Setting up an elasticsearch cluster for the first time here. I need some advice on creating my index.
This index will store information about emails. The plan is to retain about 10 years worth of message data. I performed some analysis on the logs and it looks like the largest month we have had is around 250gb compressed (gunzip so I think that's DEFLATE), with the average being around 100gb compressed. So if that were on the high end, a total of 250 x 12 =3TB/year or 30TB for 10 years. Now, I'm probably not going to index everything here and how we are going to index this data is still trying to be understood. But I've learned that certain index settings are static and cannot be changed, so I was hoping to get the shard count right.

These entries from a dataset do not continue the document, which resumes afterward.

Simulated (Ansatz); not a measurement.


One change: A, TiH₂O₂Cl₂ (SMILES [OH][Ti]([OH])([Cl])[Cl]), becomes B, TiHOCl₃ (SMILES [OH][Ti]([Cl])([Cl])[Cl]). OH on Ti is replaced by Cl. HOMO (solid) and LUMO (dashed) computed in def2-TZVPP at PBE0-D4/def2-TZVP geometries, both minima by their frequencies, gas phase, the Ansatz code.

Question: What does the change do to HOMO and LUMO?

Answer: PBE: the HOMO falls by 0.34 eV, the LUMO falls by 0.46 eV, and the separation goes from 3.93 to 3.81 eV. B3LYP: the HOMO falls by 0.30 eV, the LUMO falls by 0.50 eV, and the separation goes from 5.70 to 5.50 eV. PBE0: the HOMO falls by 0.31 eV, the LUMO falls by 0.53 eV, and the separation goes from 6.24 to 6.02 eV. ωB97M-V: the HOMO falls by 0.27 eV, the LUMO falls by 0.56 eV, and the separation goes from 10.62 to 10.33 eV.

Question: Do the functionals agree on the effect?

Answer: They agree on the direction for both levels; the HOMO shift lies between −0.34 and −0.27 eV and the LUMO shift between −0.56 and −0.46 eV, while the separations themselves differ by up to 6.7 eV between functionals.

I currently have 10 nodes in my cluster that are data nodes, all with 64gb ram each with a 25gb heap size and 5TB of attached storage per node (so total 50TB). I also have 4 ingest nodes, 2 coordinating nodes, and 3 master nodes.
So here are some questions I have:
- Does it make sense to divide the data into multiple indices? Perhaps by month or year? Is there a performance increase?
- I've taken a look at https://www.elastic.co/blog/how-many-shards-should-i-have-in-my-elasticsearch-cluster. One thing it mentions is "For use-cases with time-based data, it is common to see shards between 20GB and 40GB in size.". This suggests to me that one index for all of this data might be a bad idea, as if I had 30TB of data then 30,000GB / 40GB = 750 shards (assuming that there is 30TB of total email data and a shard size of 40GB).
- One thing I haven't taken into account yet are replica shards. If I have 50TB total and 30TB of data (again, this would be worst case), then I would need to have more disk space on my data notes, right? Also, how many replica shards is best for production?
Please feel free ask additional questions about my setup. I'm sorry if some of my assumptions are off here, I'm still learning so I appreciate your valuable input.